Countries including the U.S. and Russia are increasingly looking to the Arctic as a source of natural resources and shipping lanes. The U.S. Geological Survey says the region contains 30 percent of the world's undiscovered natural gas and 15 percent of oil. If Canada's claim is accepted by the U.N. commission, it would dramatically grow its share.
Countries must submit proposals to the U.N. Commission on the Limits of the Continental Shelf to request an extension of their nautical borders. Currently, under international law, Canada, Denmark, Norway, Russia and the U.S. the five countries with territories near the Arctic Circle_are allotted 200 nautical miles from their northern coasts.
Under the U.N. Convention on the Law of the Sea, exclusive claims can be vastly expanded for Arctic nations that prove that their part of the continental shelf extends beyond that zone.
Baird said Canada's submission last week set out the potential outer limits of the country's continental shelf in the Atlantic a claim of about 1.2 million square kilometers. He said that's roughly the size of Alberta and Saskatchewan combined.
Canada's follow-up submission will include a claim to the Lomonosov Ridge, an undersea mountain range between Ellesmere Island, Canada's most northern land mass, and Russia's east Siberian coast. That claim would extend Canada's claim 200 nautical miles beyond the North Pole.
The submission that Canada filed with the U.N. is essentially a series of undersea co-ordinates that map what the government claims is the country's extended continental shelf.
Baird said it's a mammoth task, and the government needs more time to complete the mapping in the Arctic and get its U.N. submission right.
"That's why we have asked our officials and scientists to do additional and necessary work to ensure that a submission for the full extent of the Continental Shelf in the Arctic includes Canada's claim to the North Pole," he said.
The U.N. submission is also political, said Michael Byers, an expert on Arctic and international law at the University of British Columbia.
"(Harper) does not want to be the prime minister seen publicly as having surrendered the North Pole, even if the scientific facts don't support a Canadian claim," Byers said. "What he's essentially doing here is holding this place, standing up for Canadian sovereignty, while in private he knows full well that position is untenable."
The U.N. submissions do not lead to a binding decision, but lay the groundwork for future country-to-country negotiations over competing territorial claims in the Arctic that could take years to resolve. Just checking the science on a claim likely will take five years, said Rob Huebert, an Arctic expert at the University of Calgary.
Byers said there isn't any particular rush for Canada to stake its claim for the North Pole, pointing out that such claims cover some of the most remote and harshest places on the planet, and commercial exploitation of resources is a long way off.

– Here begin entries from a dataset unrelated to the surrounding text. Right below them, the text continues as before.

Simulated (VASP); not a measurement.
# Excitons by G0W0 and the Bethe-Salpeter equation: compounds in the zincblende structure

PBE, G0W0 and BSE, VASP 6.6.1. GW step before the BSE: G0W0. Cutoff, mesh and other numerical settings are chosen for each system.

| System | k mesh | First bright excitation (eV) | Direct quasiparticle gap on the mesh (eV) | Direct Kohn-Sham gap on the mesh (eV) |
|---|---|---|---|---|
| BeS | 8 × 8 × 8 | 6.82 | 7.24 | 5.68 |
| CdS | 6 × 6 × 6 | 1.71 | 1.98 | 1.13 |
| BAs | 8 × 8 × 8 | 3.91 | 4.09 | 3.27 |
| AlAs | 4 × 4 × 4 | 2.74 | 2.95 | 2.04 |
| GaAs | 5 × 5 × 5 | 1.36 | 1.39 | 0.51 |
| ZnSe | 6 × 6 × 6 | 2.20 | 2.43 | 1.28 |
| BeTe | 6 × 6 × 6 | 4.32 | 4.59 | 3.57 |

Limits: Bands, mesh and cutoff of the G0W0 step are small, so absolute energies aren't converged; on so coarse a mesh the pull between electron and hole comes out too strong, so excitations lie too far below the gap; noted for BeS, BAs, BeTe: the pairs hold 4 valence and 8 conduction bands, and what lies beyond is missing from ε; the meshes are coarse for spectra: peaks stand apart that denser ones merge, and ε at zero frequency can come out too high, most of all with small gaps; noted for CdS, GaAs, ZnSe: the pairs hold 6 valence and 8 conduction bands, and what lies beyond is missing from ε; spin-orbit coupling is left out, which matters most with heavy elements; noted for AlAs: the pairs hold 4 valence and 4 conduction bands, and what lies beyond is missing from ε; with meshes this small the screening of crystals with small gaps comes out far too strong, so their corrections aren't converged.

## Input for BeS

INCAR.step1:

"We're talking about the center of a large, inhospitable ocean that is in total darkness for three months each year, thousands of miles from any port," he said. "The water in the North Pole is 12,000 feet (3,650 meters) deep and will always be covered by sea ice in the winter. It's not a place where anyone is going to be drilling for oil and gas.
"So it's not about economic stakes, it's about domestic politics."